With Banks being less than supportive of business I was
astonished to hear the results of a survey conducted by trade credit insurer
Atradius in relation to payment barometers and more relevantly, the business
conducted on open credit terms as opposed to cash. This was circulated within
CCR reports and news.
I accept of course this may have been a survey limited to
Atradius clients but if reflected nationally, then I sense the period of
suppressed activity and performance along with the expected second dip
recession will last much longer than is necessary.
Apparently, Enterprises across the UK are showing a relative
preference for the safety of cash-based sales as their preferred management
tool. Some 47% alone of their B2B transactions are on open credit, 16% below
the European average.
While significantly, 36% of credit based sales involved
foreign buyers, 23% of UK respondents said they would not offer credit to overseas buyers.

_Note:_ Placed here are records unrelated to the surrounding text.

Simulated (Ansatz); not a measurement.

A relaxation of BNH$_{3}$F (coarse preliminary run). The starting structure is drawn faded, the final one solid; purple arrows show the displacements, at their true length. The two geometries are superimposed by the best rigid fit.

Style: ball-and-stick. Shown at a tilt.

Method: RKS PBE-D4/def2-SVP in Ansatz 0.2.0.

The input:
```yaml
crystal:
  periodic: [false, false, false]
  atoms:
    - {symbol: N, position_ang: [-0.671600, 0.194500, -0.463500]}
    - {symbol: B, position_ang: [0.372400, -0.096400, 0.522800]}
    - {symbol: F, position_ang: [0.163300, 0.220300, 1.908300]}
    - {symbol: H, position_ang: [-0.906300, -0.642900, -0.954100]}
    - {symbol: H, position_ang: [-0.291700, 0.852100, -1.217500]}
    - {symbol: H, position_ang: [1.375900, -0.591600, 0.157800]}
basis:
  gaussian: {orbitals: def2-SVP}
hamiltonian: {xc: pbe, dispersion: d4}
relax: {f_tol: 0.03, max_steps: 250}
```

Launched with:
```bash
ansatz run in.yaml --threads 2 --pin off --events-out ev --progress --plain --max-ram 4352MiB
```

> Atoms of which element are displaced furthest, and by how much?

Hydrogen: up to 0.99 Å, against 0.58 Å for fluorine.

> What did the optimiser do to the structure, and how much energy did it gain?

Furthermore, 40% of British firms questioned said a need or
desire to foster long term client and trading relationships were the prime
reasons for offering open credit.
In the IT Distribution sector for example almost 90% of B2B
sales are on open credit and I suspect similar high percentages may be found in
other sectors. Even in export markets, the percentage was as high as 75%.
The statistics according to the Atradius survey make for
worrying reading.
On the one hand, there is acceptance open credit is used to
enhance client and trading relationships but on the other, the level of open
credit is abysmally low – how can the two possibly relate?
More than 1 in 5 businesses would simply not trade with
overseas buyers unless it was on a cash pre-paid basis. Such businesses are
either doing exceptionally well and can pick and choose or alternatively are
missing out on huge opportunities.
Open credit is recognized as a business driver and
facilitator and credit management today, being so refined and precise has a
crucial role in encouraging new and continuous sales growth. Avoiding bad debt
or slower payment at all cost is an appalling negative reaction to recession
and increased levels of bankruptcy as it merely serves to stagnate already
declining business volume. Clam up, and your competitors will steal a march and
retain the advantage.
What Enterprises need do is enhance credit management
posture, contain and manage risk and bad debt while working processes across
the business to meet the challenge of extended or slower payment. It is times
like these that reward entrepreneurial and forward-thinking Enterprises,
enhancing ten-fold client and trading relationships and assuring future growth.
Credit fuels business, restrict it, and you will strangle flow.